MSHA is required by statute to conduct inspections at least four times a year for underground mines. These are supposed to be “wall-to-wall inspections” that go through the entire mine. While an inspection is in progress, an inspector can cite violations and have fines imposed on the mine’s operator. Any violation of safety must be corrected immediately. The inspector may remove all workers from the mine until the problem is fixed, if necessary. MSHA has begun an enforcement blitz, as well as some internal investigation. In one recent week, agency personnel spot-inspected  fifty-seven mines across ten states.

In addition to responses from agency inspectors, informal, third-party “inspectors” have also increased attention to mine safety. The number of anonymous calls MSHA has received from other Massey Energy mines has increased. At least three Massey mines have reportedly been closed since April 5 as the result of anonymous tips concerned about safety. Further, MSHA has examined its own operations. For example, MSHA has reported finding errors in a computer program that compiled violations so as to put mines on a watch list. Apparently Massey’s Upper Big Branch would have been placed on the agency’s watch list had the program been working correctly. However, because Upper Big Branch had actually improved its safety record, Upper Big Branch still would probably have been open the day of the accident even if it appeared on the agency watch list.

One concern centers on the level of MSHA’s current statutorily defined penalties, and whether MSHA’s enforcement of those penalties is enough to deter future risky behavior.  For violations of  section 104 of the Mine Improvement and New Emergency Response Act of 2006, MSHA can issue fines of up to $250,000 for an “unwarrantable failure of the mine operator or contractor to comply” with safety standards.  However, MSHA usually issues fines at much lower levels, and these fines are routinely appealed for years. Because a long history of violations puts mines on a watch list, necessitating increased MSHA oversight, mine owners have an incentive to appeal as many violations as possible, keeping them off their records. Massey Energy, the owner of the Upper Big Branch mine, reportedly owed $2,000,000 in fines from Upper Big Branch alone. According to an Associated Press story, “Last year alone, MSHA cited Upper Big Branch for 495 violations and proposed $911,802 in fines.”

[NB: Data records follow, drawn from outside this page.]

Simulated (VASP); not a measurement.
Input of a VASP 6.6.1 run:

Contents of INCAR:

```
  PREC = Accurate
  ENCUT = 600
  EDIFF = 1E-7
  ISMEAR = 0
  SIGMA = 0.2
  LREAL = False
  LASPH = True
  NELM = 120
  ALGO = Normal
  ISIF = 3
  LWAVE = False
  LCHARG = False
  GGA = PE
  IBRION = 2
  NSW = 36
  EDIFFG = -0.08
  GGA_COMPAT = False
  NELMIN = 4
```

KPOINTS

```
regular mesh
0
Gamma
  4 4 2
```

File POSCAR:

When a regulatory agency’s fines are not sufficient to deter behavior, the law may sometimes provide for private rights of action, which could allow employees to sue for unsafe work conditions. However, the only private right of action for miners apparently only protects from discrimination those miners who specifically ask for inspections. Thus, although there are private wrongful death suits against Massey Energy, these will be filed in state court, such as West Virginia, where questions have been raised about whether Massey Energy has close ties to state courts. Massey’s entry into bankruptcy also raises questions about whether private rights of action can actually produce much future deterrence.